A new day comes with a new dawn. With the announcement of director Matt Reeves dropping out of The Twilight Zone remake and signing on to direct Dawn of the Planet of the Apes, Twentieth Century Fox has brought on screenwriter Mark Bomback to tailor the script to Reeves’ strengths.

THR is reporting that Bomback will be brought on to the Apes project to do a pass on the script before the film goes into production. Bomback, whose writing credits include Live Free or Die Hard and Len Wiseman’s Total Recall remake, will rewrite the original script by Amanda Silver and Rick Jaffa, who also wrote the script for The Rise of the Planet of the Apes in 2011.
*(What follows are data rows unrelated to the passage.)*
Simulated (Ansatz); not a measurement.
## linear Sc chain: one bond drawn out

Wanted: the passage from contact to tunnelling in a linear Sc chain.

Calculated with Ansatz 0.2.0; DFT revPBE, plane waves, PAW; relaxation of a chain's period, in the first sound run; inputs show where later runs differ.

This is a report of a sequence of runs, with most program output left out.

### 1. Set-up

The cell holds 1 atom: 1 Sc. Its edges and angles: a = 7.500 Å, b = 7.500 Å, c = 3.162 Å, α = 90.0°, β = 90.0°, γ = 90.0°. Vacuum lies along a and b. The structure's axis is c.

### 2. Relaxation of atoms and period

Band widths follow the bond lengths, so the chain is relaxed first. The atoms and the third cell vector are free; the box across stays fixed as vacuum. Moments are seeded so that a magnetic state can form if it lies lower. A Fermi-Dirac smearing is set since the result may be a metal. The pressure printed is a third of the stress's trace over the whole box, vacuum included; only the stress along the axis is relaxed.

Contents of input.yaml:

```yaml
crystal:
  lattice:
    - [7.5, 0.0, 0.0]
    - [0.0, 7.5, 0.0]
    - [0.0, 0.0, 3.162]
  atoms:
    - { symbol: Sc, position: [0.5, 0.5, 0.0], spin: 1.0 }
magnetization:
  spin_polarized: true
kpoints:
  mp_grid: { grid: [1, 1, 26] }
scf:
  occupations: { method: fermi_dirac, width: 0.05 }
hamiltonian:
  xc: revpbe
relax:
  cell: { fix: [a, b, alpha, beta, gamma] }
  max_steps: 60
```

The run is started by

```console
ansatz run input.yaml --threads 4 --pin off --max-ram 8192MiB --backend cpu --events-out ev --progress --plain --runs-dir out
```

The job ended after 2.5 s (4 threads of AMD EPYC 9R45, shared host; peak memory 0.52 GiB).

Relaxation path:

Matt Reeves was brought onto Dawn of the Planet of the Apes when Twentieth Century Fox decided to get the sequel on track as quickly as possible. The director of the previous film, Rupert Wyatt, walked away to direct the film Agent 13 starring Charlize Theron. [The writer of that movie, T.S. Nowlin, wrote another sci-fi script that Tom Cruise may star in. - Ed.] Reeves is an inspired choice and has proven himself as a more than capable director with his recent films, Cloverfield in 2008 and Let Me In, the American remake of the popular Swedish horror film Let the Right One In, in 2010. There is no doubt Reeves will elevate the material to make a worthy sequel.